Chicken Enchilada Soup

Add to soup pot and cook on stovetop over medium heat:

4x chicken breasts, cooked & shredded

29oz chicken broth

2x 15oz cans of green enchilada sauce

2x cans of diced green chilis

2/3c water

1-1/2T cumin

1T chili powder

1t onion powder

1t garlic powder

In the last half hour of cooking, add to the pot:

2/3c corn

2/3c instant rice

4oz cream cheese

Cook another 20 minutes over med-lo heat and serve!

Laura's Chicken Divan

3x chicken breasts

1/2c mayonnaise

1 can cream of chicken soup (or, Laura suggests creating your own cream sauce and adding bouillon)

1/2tsp curry powder

1tsp lemon juice

bread crumbs

1 pkg whole frozen broccoli cooked

Steam chicken breasts for 20minutes.

Bone chicken.

Mix mayonnaise, chicken soup, curry powder and lemon juice. Layer the above mixture with chicken and broccoli.

Top with 1cup of cheddar cheese and bread crumbs.

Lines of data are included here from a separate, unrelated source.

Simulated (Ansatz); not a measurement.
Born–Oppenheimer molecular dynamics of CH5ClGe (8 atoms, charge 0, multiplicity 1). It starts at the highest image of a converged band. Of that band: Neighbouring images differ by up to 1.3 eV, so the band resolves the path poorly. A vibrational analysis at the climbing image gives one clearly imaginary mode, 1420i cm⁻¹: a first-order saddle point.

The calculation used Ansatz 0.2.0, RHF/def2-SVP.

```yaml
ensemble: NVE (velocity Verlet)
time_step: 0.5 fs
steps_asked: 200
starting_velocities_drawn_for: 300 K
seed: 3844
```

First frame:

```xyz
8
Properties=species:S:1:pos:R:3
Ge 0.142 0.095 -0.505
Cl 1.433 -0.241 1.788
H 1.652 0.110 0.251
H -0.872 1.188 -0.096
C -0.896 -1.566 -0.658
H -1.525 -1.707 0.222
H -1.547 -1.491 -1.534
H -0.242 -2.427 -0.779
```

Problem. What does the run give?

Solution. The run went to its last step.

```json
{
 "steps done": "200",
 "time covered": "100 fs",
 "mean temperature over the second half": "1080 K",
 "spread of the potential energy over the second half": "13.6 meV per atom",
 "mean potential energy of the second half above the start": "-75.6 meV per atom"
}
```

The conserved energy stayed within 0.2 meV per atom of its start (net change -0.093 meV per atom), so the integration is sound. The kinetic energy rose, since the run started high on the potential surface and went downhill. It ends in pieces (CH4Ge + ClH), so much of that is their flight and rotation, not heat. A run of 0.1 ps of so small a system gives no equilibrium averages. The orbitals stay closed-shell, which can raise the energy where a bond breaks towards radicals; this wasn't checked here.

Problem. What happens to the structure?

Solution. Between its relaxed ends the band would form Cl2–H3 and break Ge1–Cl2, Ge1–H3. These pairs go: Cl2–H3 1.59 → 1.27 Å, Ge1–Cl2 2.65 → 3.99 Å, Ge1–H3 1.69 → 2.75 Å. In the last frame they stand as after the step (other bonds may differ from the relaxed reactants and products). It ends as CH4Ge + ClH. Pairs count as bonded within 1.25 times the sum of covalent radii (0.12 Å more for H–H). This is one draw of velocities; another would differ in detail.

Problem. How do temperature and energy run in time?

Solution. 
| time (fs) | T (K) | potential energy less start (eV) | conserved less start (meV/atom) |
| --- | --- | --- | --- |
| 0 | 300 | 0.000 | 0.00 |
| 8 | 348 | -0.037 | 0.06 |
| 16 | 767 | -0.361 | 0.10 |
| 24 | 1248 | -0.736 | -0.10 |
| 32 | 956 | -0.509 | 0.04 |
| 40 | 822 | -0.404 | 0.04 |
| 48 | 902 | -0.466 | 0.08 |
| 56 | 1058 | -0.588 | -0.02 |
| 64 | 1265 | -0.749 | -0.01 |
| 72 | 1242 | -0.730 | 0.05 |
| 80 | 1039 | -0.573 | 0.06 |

Bake 1hour at 350 degrees.

Sonja's Chocolate Chip Cookies

1-1/2 sticks of butter, softened

3x big spoonfuls of peanut butter (Adam’s Creamy style)

2x eggs

1tsp vanilla extract

1tsp baking soda

Barely 1cup brown sugar with a token 1Tbsp of white sugar

Beat together with mixer. Then add:

2-1/4c flour

2c Ghiradelli chocolate chips

Bake at 375degrees for 8-9 minutes.

Ken's Chili

Ken says he just throws in whatever he has and stops when the pot is full. Here are the ingredients he most recently used for a pot of chili:

Can of Italian diced tomatoes

Bell peppers (green and red)

Onion

Tomato sauce

Northern beans, Pinto beans & Kidney beans

Garlic (a lot!)

Ground turkey

Spicy pepper

Oregano

Serve topped with cheese and a side of garlic bread!